OK, let’s see what we get! First up, what uv coverage do we get?
from astropy.constants import c
c = c.to('m/s').value
with fits.open('woden_P18Hetdex03_band01.uvfits') as hdu:
uu = (hdu[0].data['UU']*c)/1e+3
vv = (hdu[0].data['VV']*c)/1e+3
fig, axs = plt.subplots(1, 1, figsize=(8, 8))
axs.plot(uu, vv, 'k.', ms=1)
axs.plot(-uu, -vv, 'k.', ms=1)
axs.set_xlabel('U (km)')
axs.set_ylabel('V (km)')
plt.show()
Thems some long baselines. Convert the UVFITS to an MS. Below is the function that’s in woden_uv2ms.py. Just copied it here to show what’s going on.
from pyuvdata import UVData
from subprocess import call
import os
def make_ms(uvfits_file, no_delete=False):
"""Takes a path to a uvfits file, checks it exists, and converts it to
a measurement set of the same name at the same location"""
##If file exists, attempt to tranform it
if os.path.isfile(uvfits_file):
##Get rid of '.uvfits' off the end of the file
name = uvfits_file[:-7]
##Delete old measurement set if requested
if no_delete:
pass
else:
call("rm -r %s.ms" %name,shell=True)
UV = UVData()
UV.read(uvfits_file)
UV.write_ms("{:s}.ms".format(name))
else:
##print warning that uvfits file doesn't exist
print("Could not find the uvfits specified by the path: "

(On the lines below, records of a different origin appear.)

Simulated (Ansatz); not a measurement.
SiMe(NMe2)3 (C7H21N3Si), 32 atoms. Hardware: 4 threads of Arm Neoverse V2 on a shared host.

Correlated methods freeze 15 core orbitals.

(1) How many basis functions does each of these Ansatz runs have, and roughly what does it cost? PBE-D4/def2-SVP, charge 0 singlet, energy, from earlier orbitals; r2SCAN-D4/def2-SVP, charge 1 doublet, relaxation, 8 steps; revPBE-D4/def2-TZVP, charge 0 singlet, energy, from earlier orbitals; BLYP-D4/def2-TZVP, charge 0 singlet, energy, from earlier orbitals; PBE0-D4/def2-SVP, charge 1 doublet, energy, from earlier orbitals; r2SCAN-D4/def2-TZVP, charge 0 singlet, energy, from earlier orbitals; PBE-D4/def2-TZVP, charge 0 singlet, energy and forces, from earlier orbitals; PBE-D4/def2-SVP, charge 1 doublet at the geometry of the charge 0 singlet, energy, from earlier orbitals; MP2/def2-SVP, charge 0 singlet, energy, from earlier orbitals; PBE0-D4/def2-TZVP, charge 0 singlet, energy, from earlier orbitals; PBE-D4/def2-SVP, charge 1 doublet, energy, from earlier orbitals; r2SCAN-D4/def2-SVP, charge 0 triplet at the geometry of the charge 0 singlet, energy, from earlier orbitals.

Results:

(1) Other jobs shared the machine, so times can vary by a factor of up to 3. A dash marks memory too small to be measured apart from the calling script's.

"\t{:s}. Skipping this tranformation".format(uvfits_file))
make_ms('woden_P18Hetdex03_band01.uvfits')
The telescope frame is set to '????', which generally indicates ignorance. Defaulting the frame to 'itrs', but this may lead to other warnings or errors.
The uvw_array does not match the expected values given the antenna positions. The largest discrepancy is 84.13106539141154 meters. This is a fairly common situation but might indicate an error in the antenna positions, the uvws or the phasing.
The uvw_array does not match the expected values given the antenna positions. The largest discrepancy is 84.13106539141154 meters. This is a fairly common situation but might indicate an error in the antenna positions, the uvws or the phasing.
Writing in the MS file that the units of the data are uncalib, although some CASA process will ignore this and assume the units are all in Jy (or may not know how to handle data in these units).
cmd = 'wsclean -name woden_P18Hetdex03 -niter 20000 '
cmd += ' -size 4096 4096 -scale 1.5asec '
cmd += ' -weight briggs 0 '
cmd += ' -auto-threshold 0.5 -auto-mask 3 -pol I -multiscale '
cmd += ' -j 12 -mgain 0.85 -no-update-model-required '
cmd += ' -beam-size 6 '
cmd += ' -abs-mem 25 '
cmd += ' woden_P18Hetdex03_band01.ms'
##My local WSClean installation is borked, so I have to print the command and run it manually
print(cmd)
# call(cmd, shell=True)
wsclean -name woden_P18Hetdex03 -niter 20000 -size 4096 4096 -scale 1.5asec -weight briggs 0 -auto-threshold 0.5 -auto-mask 3 -pol I -multiscale -j 12 -mgain 0.85 -no-update-model-required -beam-size 6 -abs-mem 25 woden_P18Hetdex03_band01.ms
I’m sure this isn’t an optimal way to do the CLEANing, and I might be able to go deeper, but this is good enough for a comparison. Let’s see what we get!
fig = plt.figure(figsize=(9, 11))
ax1 = fig.add_subplot(211, projection=wcs)
ax1.imshow(data, origin='lower', cmap='Blues', vmin=0, vmax=1e-3)
half_width=2048
ax1.set_xlim(cent_x - half_width, cent_x + half_width)
ax1.set_ylim(cent_y - half_width, cent_y + half_width)
vmax = 5e-3
im = ax1.imshow(data, origin='lower', cmap='Blues', vmin=0, vmax=vmax)
plt.colorbar(im, ax=ax1, label='Flux (Jy/beam)')
ax1.set_title('LoTSS mosaic')
with fits.open('woden_P18Hetdex03-image.fits') as hdu:
wcs_woden = WCS(hdu[0].header).celestial
data_woden = np.squeeze(hdu[0].data)
ax2 = fig.add_subplot(212, projection=wcs_woden)
im = ax2.imshow(data_woden, origin='lower', cmap='Blues', vmin=0, vmax=vmax)
plt.colorbar(im, ax=ax2, label='Flux (Jy/beam)')
ax2.set_title('Imaged WODEN sim')
ax1.set_xlabel(' ')
ax1.set_ylabel('Dec')
ax1.set_xticklabels([])
ax2.set_xlabel('RA')
ax2.set_ylabel('Dec')
# plt.tight_layout()
plt.show()
WARNING: FITSFixedWarning: 'datfix' made the change 'Set MJD-OBS to 60626.130508 from DATE-OBS'. [astropy.wcs.wcs]
OK, so obviously the CLEAN on the WODEN sim isn’t the greatset. This image is not beam corrected, so sources towards the edge of the field appear dimmer. And of course I cropped the sky model to the cutout size, so we’re missing some sources from the corners. But overall I reckon this is a decent example of what you can do, and we’re matching reality pretty well.